First-time playwright Peter Morgan -- author of the Oscar-winning films The Queen and The Last King of Scotland -- has offered an astonished and astonishing gaze at what transpires when two driven men fight a championship verbal bout where only one man can prevail. If the Broadway production is somewhat less electrifying than it was in London, it's because the small Donmar Warehouse lent the 105-minute intermissionless piece an immediacy it doesn't quite have at the Jacobs, where the larger surroundings and proscenium staging seems to have slightly flattened the drama.
Having been deprived of both his American popularity by the cancellation of his talk show and his regular table at Sardi's, Frost decides that talking to Nixon in front of the cameras will put him back in the international spotlight. Nixon assumes that in batting aside the cream-puff questions he anticipates Frost will ask, he'll show himself to be a misunderstood statesman, welcome once more in the international political whirl. And, thanks to the not-so-good-old-days of checkbook journalism, Nixon will make a pretty penny doing it.
Right off, Morgan establishes stakes that couldn't be much higher -- and then maximizes them in nifty ways. He drops in the touch-and-go problems that Frost, who's being underestimated by advertisers, encounters in raising the capital necessary to launch his project. Morgan further ramps up the excitement by establishing the initial advantages Nixon gets over Frost when they finally dive into the taping. That advantage is maintained until Frost's investigator, writer Jim Reston (Stephen Kunken) -- who's long made it his business to nail Nixon -- comes up with something out of left field that shifts the balance. Incidentally, that discovery leads Nixon to utter a dictum about legality and the Presidency that seems to be guiding the current occupant of the Oval Office.
Watching Frost/Nixon, which has been directed by Michael Grandage with hard-nosed assurance, is like observing an intellectual boxing-match. The early scenes are akin to training-camp workouts, complete with sparring partners. The interviews are a four-round contest with the knockout punch delivered in the fourth round.
Set designer Christopher Oram (who also did the costumes) keeps the stage as bare as an arena, although high above it are television monitors that eventually display the central characters' faces in unforgiving close-ups.
While neither Langella nor Sheen bears a strong resemblance to the actual men they portray, to call their performances bravura is only to hint at the acting heights they scale. Langella not only has the Nixon mannerisms under complete control; he very impressively suggests Nixon's in-and-out sense of humor -- the jokes that land, the ones that don't. When Nixon finally cracks, Langella's body language and face, particularly larger-than-life on those television monitors, is a virtual poem of craggy defeat. For his part, Sheen has assimilated Frost's inflections and behavior, but he's never a walking caricature.

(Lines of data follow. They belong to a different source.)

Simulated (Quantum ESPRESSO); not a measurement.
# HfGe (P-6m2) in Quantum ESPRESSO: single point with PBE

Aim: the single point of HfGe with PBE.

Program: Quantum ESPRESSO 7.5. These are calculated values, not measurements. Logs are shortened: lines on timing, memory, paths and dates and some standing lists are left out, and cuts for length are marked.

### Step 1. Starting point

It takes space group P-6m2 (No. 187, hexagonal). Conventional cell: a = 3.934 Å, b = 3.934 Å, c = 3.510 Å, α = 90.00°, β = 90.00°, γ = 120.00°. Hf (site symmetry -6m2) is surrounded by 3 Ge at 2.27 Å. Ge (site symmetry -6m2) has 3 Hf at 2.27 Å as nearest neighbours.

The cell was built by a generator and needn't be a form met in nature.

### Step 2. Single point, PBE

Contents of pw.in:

Of the supporting cast, Remy Auberjonois as Frost pal/producer John Birt, Corey Johnson as Nixon's chief of staff, Jack Brennan, Stephen Rowe as uber-agent Swifty Lazar and CBS newsman Mike Wallace, and Sonya Walger as Frost's gal pal Caroline Cushing do the script more than justice. However, the usually outstanding Stephen Kunken lacks the obligatory dynamism for Reston, who narrates the play and is intended to impart much of its urgency with his furious disdain for Nixon.
What Frost/Nixon brilliantly delivers is a figurative battle of heavyweights -- without a jab too many or a hook too few.